Of course, pac-man has a nemesis: the ghosts! 8 leaders were sent around the maze, each draped in a sheet of some kind. When caught by a ghost, kids had to drop any balls they’d collected and follow the ghost to the “prison” in a large open space at the centre of the maze. Kids were free to collect balls in any section of the maze, not just near their home base, but the farther they roamed, the higher the risk of getting caught.
The prison was run like many we’ve run before and since – kids were required to do all sorts of random things to get free and return to the action. Sometimes they had to sing silly songs, or do silly dances, or perhaps provide profuse flattery to the leader in charge!
And there you have it – a very simple game. Easy to set up, easy to teach, easy to run. No bizarre rules to explain (or get confused), no weird supplies to locate. Running it as a night game meant the balls weren’t too simple too find, and made the ghosts more ghostly.

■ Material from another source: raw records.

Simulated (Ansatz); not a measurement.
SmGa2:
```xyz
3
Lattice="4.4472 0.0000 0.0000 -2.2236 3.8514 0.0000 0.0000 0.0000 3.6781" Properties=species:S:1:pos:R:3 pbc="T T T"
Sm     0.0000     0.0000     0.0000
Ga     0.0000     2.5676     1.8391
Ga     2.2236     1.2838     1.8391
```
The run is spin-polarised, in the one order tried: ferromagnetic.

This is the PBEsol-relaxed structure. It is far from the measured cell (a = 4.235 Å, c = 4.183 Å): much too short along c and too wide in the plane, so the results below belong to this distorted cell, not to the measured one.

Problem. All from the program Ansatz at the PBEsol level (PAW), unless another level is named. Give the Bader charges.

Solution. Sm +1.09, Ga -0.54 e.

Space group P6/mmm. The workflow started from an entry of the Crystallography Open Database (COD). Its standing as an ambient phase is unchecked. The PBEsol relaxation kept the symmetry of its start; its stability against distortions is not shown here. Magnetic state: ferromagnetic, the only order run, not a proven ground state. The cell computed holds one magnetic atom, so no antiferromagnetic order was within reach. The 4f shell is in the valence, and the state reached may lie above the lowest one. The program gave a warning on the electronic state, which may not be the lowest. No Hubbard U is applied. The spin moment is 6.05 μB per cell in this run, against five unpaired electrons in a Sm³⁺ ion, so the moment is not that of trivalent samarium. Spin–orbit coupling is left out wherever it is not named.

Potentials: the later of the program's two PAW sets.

So why was this game so popular? Why is it still remembered so fondly, 5 years after the fact?
I think there are two main reasons.
1) It captured imaginations
Most people have played the computer game Pac Man. It was easy to relate the simple elements of the game we were playing to the computer game they remembered – making the whole thing seem much more sophisticated than it actually was. We weren’t running around collecting balls and avoiding leaders – we were in a computer eating dots and fleeing from ghosts!
2) Location, location, location
This game only worked because we were running around an old maze. Without those walls, the idea of being in the computer game falls apart. By creating a game that worked with the unique location available to us, we were able to make the game more than a game. It was a special game, one that is forever associated in all our minds with that location.
So why tell you this? I assume it’s unlikely you’ll be running night games in your own abandoned maze any time soon. If you do have access to a maze for night games, keep Human Pac-Man in mind! For the rest of you, though, consider those two points when preparing games for your own events.
Capture Imaginations – instead of running complex games, use simple games with easily understood rules, and make them interesting with a great story.
Location – make the most of the location you have. Choose, or create, games that engage with the environment they’re played in.